After London, Judi and I did another road trip together, this time to the east coast of northern England, Edinburgh, Loch Lomond, the Lake District. We stumbled into an art gallery in Judi’s hometown of Birmingham, surprised by a Bob Dylan show, and bought matching prints: Rose on a Hillside. By the time we returned to her home in Cheltenham, Judi was tired, but happy. I hoped she was truly in remission, that she had fought and won. But nine months later, Judi lost the battle.
When I learned the news yesterday morning, I was lost in the universal pain and sorrow of grief for a friend, a woman who will not see her son’s wedding, will never hold her future grandchildren. It was a beautiful day in Seattle – bright blue sky, pink cherry blossoms, yellow daffodils. The sweet fragrance of spring was in the air. I wandered my neighborhood trying to walk away the pain. I walked to exhaustion and still felt troubled, a heavy sadness settling into my bones. I’d been calling England every other weekend or so since last summer, not wanting to lose the close connection we’d reestablished during those long driving hours last June. We talked of dreams. “What’s on your bucket list?” I asked during a recent call.
“More travel,” she said without pause.
“Where?” I asked.
“Southern Italy,” she said, her voice dreamy and soft. “I’ve never been to southern Italy.”
I wanted to make that trip a reality this summer but that too was taken from Judi.
As I walked the streets blindly until I passed Holy Rosary, the local Catholic church – a church I have not entered in the many years I’ve lived in West Seattle – an old urge returned. I longed for the cool quiet of an empty church, the filtered light through stained glass windows, the heavy smell of candles and incense. I wanted to find that gentle peace of acceptance. I tried the side door. Locked. I tried the front doors. Locked. I stood for a moment, surprised and disappointed. Solace denied. I could not sit in meditative silence. I could not light a candle for my dear friend. I didn’t know that churches were locked. I remembered entering churches on a recent trip to the east coast. Is it only tourist churches that remain unlocked during the day?

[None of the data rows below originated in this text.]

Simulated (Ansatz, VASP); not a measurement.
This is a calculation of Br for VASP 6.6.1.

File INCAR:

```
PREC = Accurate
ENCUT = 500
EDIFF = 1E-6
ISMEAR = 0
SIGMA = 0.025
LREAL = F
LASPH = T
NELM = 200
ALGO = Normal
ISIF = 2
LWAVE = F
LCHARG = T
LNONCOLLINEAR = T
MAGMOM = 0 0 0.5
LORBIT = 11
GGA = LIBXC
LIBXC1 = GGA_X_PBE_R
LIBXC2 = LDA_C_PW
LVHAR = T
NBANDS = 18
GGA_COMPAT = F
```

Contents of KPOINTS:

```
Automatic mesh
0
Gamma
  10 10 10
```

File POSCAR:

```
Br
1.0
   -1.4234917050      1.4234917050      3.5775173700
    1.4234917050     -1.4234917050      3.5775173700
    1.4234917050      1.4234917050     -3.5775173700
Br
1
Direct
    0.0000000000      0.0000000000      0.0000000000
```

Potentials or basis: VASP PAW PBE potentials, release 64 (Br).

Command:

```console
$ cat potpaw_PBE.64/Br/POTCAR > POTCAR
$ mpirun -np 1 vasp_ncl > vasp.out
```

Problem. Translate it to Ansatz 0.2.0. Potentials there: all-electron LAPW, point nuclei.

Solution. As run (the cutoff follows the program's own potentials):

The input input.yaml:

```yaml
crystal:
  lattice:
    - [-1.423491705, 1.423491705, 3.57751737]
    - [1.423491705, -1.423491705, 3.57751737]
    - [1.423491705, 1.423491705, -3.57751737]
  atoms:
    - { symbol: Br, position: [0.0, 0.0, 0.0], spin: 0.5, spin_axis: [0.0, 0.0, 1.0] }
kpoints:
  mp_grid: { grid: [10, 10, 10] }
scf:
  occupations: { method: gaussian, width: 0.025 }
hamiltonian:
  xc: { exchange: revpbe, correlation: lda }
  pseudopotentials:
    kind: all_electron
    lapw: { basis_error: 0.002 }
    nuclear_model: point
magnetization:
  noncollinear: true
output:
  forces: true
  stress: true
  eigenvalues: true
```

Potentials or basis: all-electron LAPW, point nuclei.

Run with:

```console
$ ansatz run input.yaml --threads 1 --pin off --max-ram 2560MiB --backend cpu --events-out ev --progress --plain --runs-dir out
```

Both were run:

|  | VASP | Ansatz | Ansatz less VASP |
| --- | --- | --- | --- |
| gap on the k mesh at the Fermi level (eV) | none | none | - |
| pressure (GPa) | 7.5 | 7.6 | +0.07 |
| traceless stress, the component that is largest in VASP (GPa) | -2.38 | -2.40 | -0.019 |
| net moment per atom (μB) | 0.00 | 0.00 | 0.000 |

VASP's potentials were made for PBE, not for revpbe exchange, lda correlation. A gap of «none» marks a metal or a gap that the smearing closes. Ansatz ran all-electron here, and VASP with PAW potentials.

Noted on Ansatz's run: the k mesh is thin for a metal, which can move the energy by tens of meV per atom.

Disappointed, I walked home. There, I gathered a few photographs of those I have lost: my dear friend, Judi; my writing partner, Sandra E. Jones; my sister, Maureen, my father. I collected a few mementos: a jade ring, a tiny theatrical mask, a Celtic medallion, a candle. I arranged my tokens on the corner of a bookcase in my writing room under a red T-shirt shaped lamp that once belonged to Sandra, and I lit the candle for my most recent lost loved one. For Judi.